Under the JV framework, the two carriers can jointly manage the sales and booking of standard and express shipments on routes between Europe and the US.
Starting with selected routes from the US, Italy, Great Britain, Ireland and Germany, the carriers will expand the network in the coming months and plan to include additional products and features in the future.
Lufthansa Cargo chairman and CEO Peter Gerber said the joint venture is “designed to provide enhanced value to customers. The combination of the two strong networks offers new routing options.”
Gerber said the co-locations of LHC warehouses, in Munich for example, is an additional benefit, as customers only need one location for export drop-off and import delivery. Aligned processes and quicker transfers between separate warehouses also lead to streamlined transport times, he said.
“Cargo customers worldwide value speed, convenience and reliability,” United Cargo president Jan Krems said. “Through our JV, United and LHC offers transatlantic shippers more options that produce these benefits—including increased frequencies on a combined network accessible through either partner’s booking channels.”
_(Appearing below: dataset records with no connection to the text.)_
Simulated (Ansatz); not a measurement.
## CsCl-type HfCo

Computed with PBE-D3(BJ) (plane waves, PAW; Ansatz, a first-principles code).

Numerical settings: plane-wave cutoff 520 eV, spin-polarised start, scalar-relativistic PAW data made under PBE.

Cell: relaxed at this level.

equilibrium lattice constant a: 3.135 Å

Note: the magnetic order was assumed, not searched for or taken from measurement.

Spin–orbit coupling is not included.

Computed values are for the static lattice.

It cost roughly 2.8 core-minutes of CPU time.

The JV comes as demand in Global air cargo fell to its lowest level in 22 months in March, as traffic measured in FTKs increased 1.7% compared to a year earlier, when March 2017 demand grew 14%, according to IATA’s latest Air Freight Market Analysis released May 2. March’s traffic growth was down five points from February. IATA’s analysis attributed much of the slowdown to a weakening of export orders from major manufacturers in Germany, Japan, the US, South Korea and China.